I’m in a bit of a writing funk, pretty typical for this time of year. If I’m going to write, I need a lot of walk-outside, free-headspace time on the trail, and the current weather has restricted this this. It hardly feels like I’m two months away from hitting the road to go and see little corn plants popping out of Wisconsin and Michigan soil, ground that is probably now covered with snow. I still try to wear shorts every day that I can, as a way of protesting the snow that still insists on falling.

I’ve stalled on the fiction piece I was working on earlier this year. I have a large chunk of it down, and I have written notes to finish it, but it doesn’t feel as fresh as it did. Of course, all writing goes through phases, and it probably needs a polish. But I worry a lot that it has stalled out after a major revelation, at a point where some of the main characters will need to be very confrontational. Confrontation isn’t always my specialty.

I have followed through on my commitment to listen to more Issues, Etc, and other religious/educational podcasts and regulate out some ESPN radio. It works most of the time, although Issues, Etc, is pretty heavy, and probably does contribute to my need to walk more and process stuff.

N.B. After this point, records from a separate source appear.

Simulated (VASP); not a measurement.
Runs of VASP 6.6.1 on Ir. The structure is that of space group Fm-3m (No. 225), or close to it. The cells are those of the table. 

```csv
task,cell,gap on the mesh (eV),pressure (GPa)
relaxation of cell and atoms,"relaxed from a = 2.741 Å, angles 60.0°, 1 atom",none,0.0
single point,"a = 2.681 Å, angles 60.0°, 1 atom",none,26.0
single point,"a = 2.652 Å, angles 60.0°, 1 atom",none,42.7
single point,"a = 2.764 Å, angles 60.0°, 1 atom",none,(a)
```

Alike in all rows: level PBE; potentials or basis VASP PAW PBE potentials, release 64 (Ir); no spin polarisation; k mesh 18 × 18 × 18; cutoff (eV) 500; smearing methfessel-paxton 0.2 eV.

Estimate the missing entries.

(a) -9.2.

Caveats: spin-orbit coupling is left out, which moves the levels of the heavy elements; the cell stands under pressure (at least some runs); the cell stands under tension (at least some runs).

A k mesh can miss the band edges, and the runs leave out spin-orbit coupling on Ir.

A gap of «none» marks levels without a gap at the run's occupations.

But the real affect of listening to theology and reading Christian blogs, it’s realizing all the crappy television and cheap lit I read is full of secularist garbage that keeps me from sharing and living in my faith. Most of this particular revelation comes from a book by Ben Shapiro, Primetime Propaganda, a book about how far left the television is, including breakdowns of specific shows from the last forty years. I knew everything on TV was liberal, but what I didn’t know was that Hollywood treats conservatives with a blind hatred, refusing to hire moderate conservatives who grow up around liberal and keep their politics “in the closet”. Of course, I still watch TV (it’s crack, what can I say), but I do it with understanding that it won’t provide me with any affirmation I need.

And at the center of it all, I think I’m just lonely. My thoughts have turned toward dating again, or at least connecting with people. Perhaps it’s just the natural progression of things, of doing something like buying a home that people usually wait to do until they get married. Certainly, getting married would make all the work I have to do around the house a lot less taxing.

It’s times like this I’m actually happy to go to the office and plant samples, empty the trash, move trays, and mop the floor. I love writing and doing this blog, but I think to myself a lot that I’d be just as happy if I was working with samples every day. Did I just write that?

The Loup River, just off Highway 81

Washed up? Hopefully not yet

At least Holy Week is early this year. I’ll miss midweek dinners at church and seeing my church family on Wednesdays, but I don’t like having to wait until the end of April for Easter. Lent hasn’t felt like the downer it has in the past, because I’ve come to realize that repentance is something to be done in joy, as we are coming before a merciful God, knowing he will forgive us. I’m looking forward to the musical festivities of Easter, and moving forward with the church year. Thanks be to God.